All the Dior Dresses That Didn’t Show at Paris Fashion Week
Think less tulle and more...paint.
Fashion illustrator Bil Donovan travels the world with Dior, creating customized portraits for their clientele. He once had a line of 30 women wait to have him paint them. It all started when one of them approached him and shyly asked, “Can you make me look beautiful?” By the time Donovan put down his paintbrush, the line of women waiting was out the door. It was the first event Donovan did in collaboration with Vogue. It would take three more for Christian Dior to come calling.

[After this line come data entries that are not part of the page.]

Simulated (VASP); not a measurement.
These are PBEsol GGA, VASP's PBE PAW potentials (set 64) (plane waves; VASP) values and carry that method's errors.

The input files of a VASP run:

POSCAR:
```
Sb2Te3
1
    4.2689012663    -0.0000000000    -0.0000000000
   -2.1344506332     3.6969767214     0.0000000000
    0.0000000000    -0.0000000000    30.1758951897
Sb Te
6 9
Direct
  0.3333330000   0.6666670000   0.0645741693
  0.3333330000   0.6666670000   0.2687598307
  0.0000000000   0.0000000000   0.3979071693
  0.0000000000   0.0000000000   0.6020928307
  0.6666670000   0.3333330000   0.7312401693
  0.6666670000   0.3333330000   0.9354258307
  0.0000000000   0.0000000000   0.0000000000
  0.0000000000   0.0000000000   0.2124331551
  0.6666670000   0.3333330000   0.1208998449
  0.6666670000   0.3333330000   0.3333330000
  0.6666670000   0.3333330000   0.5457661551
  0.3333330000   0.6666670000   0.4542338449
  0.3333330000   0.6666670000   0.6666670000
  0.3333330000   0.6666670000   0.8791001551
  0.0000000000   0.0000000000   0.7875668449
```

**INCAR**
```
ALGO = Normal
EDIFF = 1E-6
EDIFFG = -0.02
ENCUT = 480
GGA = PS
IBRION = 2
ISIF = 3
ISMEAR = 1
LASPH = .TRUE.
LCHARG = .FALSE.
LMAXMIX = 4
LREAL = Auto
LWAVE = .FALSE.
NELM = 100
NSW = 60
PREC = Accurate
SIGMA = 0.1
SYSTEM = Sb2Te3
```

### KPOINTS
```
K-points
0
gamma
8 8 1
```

Now Donovan has been the artist-in-residence for the fashion house since 2009. He has since taught illustration at FIT and SVA. His work has been featured in Vogue, Elle, and New York Magazine. Donovan even had his work featured in The MET’s Costume Institute. Sitting in his studio covered from floor to ceiling with his brush strokes, his paper-and-paint visions of dresses and design, Donovan can hardly believe how he got there.
He remembers the exact moment he fell in love with the way dresses looked and moved and felt. It was the scene in Sabrina where Audrey Hepburn enters (or, as Donovan says, “floats into”) the ballroom in a Givenchy gown. Donovan decided right there, in front of his TV in South Philadelphia, that he would work in fashion. After a lifelong obsession with old-Hollywood glamour, years of schooling, and teachers telling him he couldn’t do it, Donovan now has so many projects and paintings of Dior dresses, he can’t choose a favorite. But when I asked politely, he managed to pull out a couple that came top of mind.
Click through to see some of Donovan’s favorite couture illustrations and read how he went from growing up in South Philadelphia to working in-house for one of the biggest names in fashion.
Want more stories like this?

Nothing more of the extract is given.